Imran Khan vows to convert PM House into a university

Following his victory in Pakistan’s general election held on 25 July, Prime Minister-designate Imran Khan has promised an ambitious education agenda and announced during his success speech on Thursday that he intends to convert the Prime Minister's House into a centre of higher education.

The famous cricketer-turned politician and chairman of the Pakistan Tehreek-e-Insaf (PTI) party, who is a graduate of the University of Oxford, had criticised the vast and lavish residence of the prime minister located near Margalla Hills of Islamabad, calling it a symbol of exploitation of the poor people.

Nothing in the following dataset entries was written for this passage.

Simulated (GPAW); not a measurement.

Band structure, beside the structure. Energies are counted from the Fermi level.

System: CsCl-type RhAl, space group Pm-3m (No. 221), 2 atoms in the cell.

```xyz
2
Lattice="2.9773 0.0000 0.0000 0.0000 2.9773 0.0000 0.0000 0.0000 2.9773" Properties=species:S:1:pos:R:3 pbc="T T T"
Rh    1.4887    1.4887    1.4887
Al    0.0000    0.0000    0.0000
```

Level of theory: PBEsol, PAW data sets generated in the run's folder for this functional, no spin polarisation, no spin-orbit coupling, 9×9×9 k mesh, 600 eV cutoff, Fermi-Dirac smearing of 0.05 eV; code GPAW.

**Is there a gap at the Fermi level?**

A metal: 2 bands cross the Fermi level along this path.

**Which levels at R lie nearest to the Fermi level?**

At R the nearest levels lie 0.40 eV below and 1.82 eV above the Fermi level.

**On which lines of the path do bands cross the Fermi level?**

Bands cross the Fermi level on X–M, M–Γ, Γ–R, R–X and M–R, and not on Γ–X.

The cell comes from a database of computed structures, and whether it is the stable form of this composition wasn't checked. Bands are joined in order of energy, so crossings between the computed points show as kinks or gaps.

He said: "I will not live in the PM House and will convert it into an educational institution where common people have access." Earlier he announced through his party’s election manifesto: "PTI will put in place the most ambitious education agenda in Pakistan’s history."

The residence of Pakistan's prime minister and other such places like the residence of the president of Pakistan and office-cum-residences of provincial governors and chief ministers are secluded, protected places, but Khan vowed to convert them into universities during his election campaign.

Academics and analysts doubt whether Khan will deliver on his public announcement given his party’s track record in Khyber Pakhtunkhwa province, where it won power in 2013. During that election campaign Imran Khan announced a plan to convert the house of the chief minister of Khyber Pakhtunkhwa province into a public library, but this did not subsequently materialise during five years of PTI rule.

Vice-Chancellor of Multan's Bahauddin Zakariya University, Professor Tahir Amin, told University World News: "Such announcements are mere political slogans and I do not think that it will be practically possible to have the prime minister live outside the official residence, which is secluded, well-guarded in view of terrorism threats and the place has enough space for reception of high-profile state guests and international delegations."

Promises to establish universities and reforming higher education had been a cornerstone of his election campaign but he was earlier criticised for not delivering on promises about higher education in Khyber Pakhtunkhwa province. When during the recent election campaign, he claimed to have set up nine universities in the province, the Higher Education Commission contradicted him and clarified that it recognises only four of those.

Boasting of setting up universities was not confined to Khan. His political rival, Shehbaz Sharif, the president of Pakistan Muslim League-Nawaz (PML-N), who had been chief minister of Punjab province during the past five years, responded to Khan’s claim by telling a press conference in June that his government established 19 universities in Punjab.

The PTI government in Khyber Pakhtunkhwa had announced it would set up 29 colleges, but 17 of them could not be established on the ground, English daily Dawn reported last year. By contrast, the PML-N provincial government in Punjab claimed during the election campaign to have set up 200 colleges, besides 19 universities.

Universities and higher education found a prominent place for the first time in election manifestoes of political parties in Pakistan as almost all contending parties vowed to transform higher education.

PTI has promised in its 2018 election manifesto to establish at least 10 technical education universities in collaboration with renowned partners from around the globe. "We will provide public scholarships and set up a National Endowment Fund for international universities, and provide international distance-learning opportunities for tertiary education," states the party manifesto.

The party also promised to regulate university curriculums to include compulsory courses on communication, reasoning and information technology, and to introduce transparency in the appointments of university leaders, as the manifesto states.

"We will remove political influence and create an independent, transparent mechanism to select vice-chancellors and senior administrators," it pledged.

The PML-N, which held power from 2013 to 2018 and was runner-up this time, had promised to further increase funding for higher education, having already increased higher education funding by 75% during its five-year tenure.

In its election manifesto, PML-N had vowed to establish higher education linkages with China, the United States, the United Kingdom and Russia, besides promising to support research, raise academic standards and increase the number of female faculty members. But it failed to win a majority.

Independent analyst and columnist Munir Ahmed told University World News: "Although I do not believe that prime minister house or the governor and chief ministers’ houses will be converted into universities, such huge claims shall continue to remind the new government of Pakistan Tehreek-e-Insaaf (PTI) to fulfil its promises made for the higher education sector during their election campaign."

The Higher Education Reforms Committee, an independent council of higher education professionals, played a significant role in convincing political parties to make higher education reforms part of their political agendas. The committee provided its recommendations mainly focusing on merit and transparency in appointments and budget increases for the universities.

Munir said that time would tell whether the incoming government of PTI would be good for higher education or whether the outgoing government of Sharif's PML-N was better, having practically delivered a lot to this sector during the past five years.